The purpose of a liberal education is gaining the ability to detect crap. And crap detection is necessary for two reasons: Because you are a fool. And so am I.
Please do not be offended by the above statements. They are cause for compassion, not criticism.
We are brothers and sisters in fool-hood. We live, move, and have our being in foolishness. And it’s not our fault. We are born into foolishness, and precious few are the voices that would call this fact to our attention — let alone point a way out.
Much of what we hear from pundits and politicians of any stripe is foolishness. Much of what we see in print and find online is foolishness. And often the first words that come out of our mouth on any given subject are pure foolishness — otherwise known as bullshit, or more simply , crap.
A problem for the ages
Alas, this has always been the case. Hamlet — Shakespeare’s most crap-aversive character — said it 500 years ago:
Thus has he—and many more of the same bevy that I know the drossy age dotes on — only got the tune of the time and outward habit of encounter, a kind of yeasty collection, which carries them through and through the most fond and winnowed opinions; and do but blow them to their trial, the bubbles are out.
Or, as rendered by No Fear Shakespeare:
He’s like so many successful people in these trashy times — he’s patched together enough fancy phrases and trendy opinions to carry him along. But blow a little on this bubbly talk, and it’ll burst. There’s no substance here.
Revision as crap detecting
Fortunately there is a solution. It starts with an operational definition of crap.
We utter crap when we string together:
- Words that have no real meaning
- Assertions that violate logic
- Arguments that have little or no supporting evidence
- Sentences that are ugly
For writers, the act of sustained attention and close examination that reveals these flaws is called revision — another word for crap detecting. Writers know that revision is not a luxury. They know that if they skip this step, their readers will be only too happy to point out the resulting crap.
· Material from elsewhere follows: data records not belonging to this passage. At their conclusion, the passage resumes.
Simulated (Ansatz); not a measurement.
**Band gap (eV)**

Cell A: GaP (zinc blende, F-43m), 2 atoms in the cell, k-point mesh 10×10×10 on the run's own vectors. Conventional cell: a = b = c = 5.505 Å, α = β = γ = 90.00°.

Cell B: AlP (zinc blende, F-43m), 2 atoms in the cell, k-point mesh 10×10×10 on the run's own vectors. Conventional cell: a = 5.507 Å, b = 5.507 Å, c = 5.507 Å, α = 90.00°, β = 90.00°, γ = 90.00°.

In a masterful essay, Paul Graham reminds us that speakers can miss this opportunity for crap detecting. We let charismatic speakers get away with illogical statements, unsupported assertions, and other species of crap.
Writers, on the other hand, don’t get a pass. The fluff that you can dish out during a speech looks vacuous on paper or screen. Those words words don’t lie. They stare back at you. They help you decide whether to start revising or find some other career.
This is one reason for every idea entrepreneur to write a book. Writing is not just about making money or building a brand or getting speaking gigs or looking good. It’s about discovering whether you actually have anything to say.
If you’re in the business of selling ideas, information, or instructions, this means everything. As Ernest Hemingway famously observed, a writer’s main tool is “a built-in, shockproof shit detector.”
By the way, it’s fine to discover that you’re full of crap. Writing helps you detect this early on — before you try to force any products or services on customers or clients. They might be too polite to ever say, “Honey, you forgot the content.”
Masters of crap detection
Crap detection is an inexhaustible subject, the study of a lifetime. I’m glad to say that there are refresher courses from two esteemed teachers. They’re both dead, but that doesn’t matter when it comes to crap detection. Their teachings are still available.
The first teacher is George Orwell, whose essay Politics and the English Language is an ode to crap detection.
The second is Neil Postman, who carried on the Orwellian tradition with another classic essay, Bullshit and the Art of Crap-Detection.
But please be careful. Be on guard. Be ever vigilant. Because anything you read — including the stuff I write — might just be pure, unadulterated crap.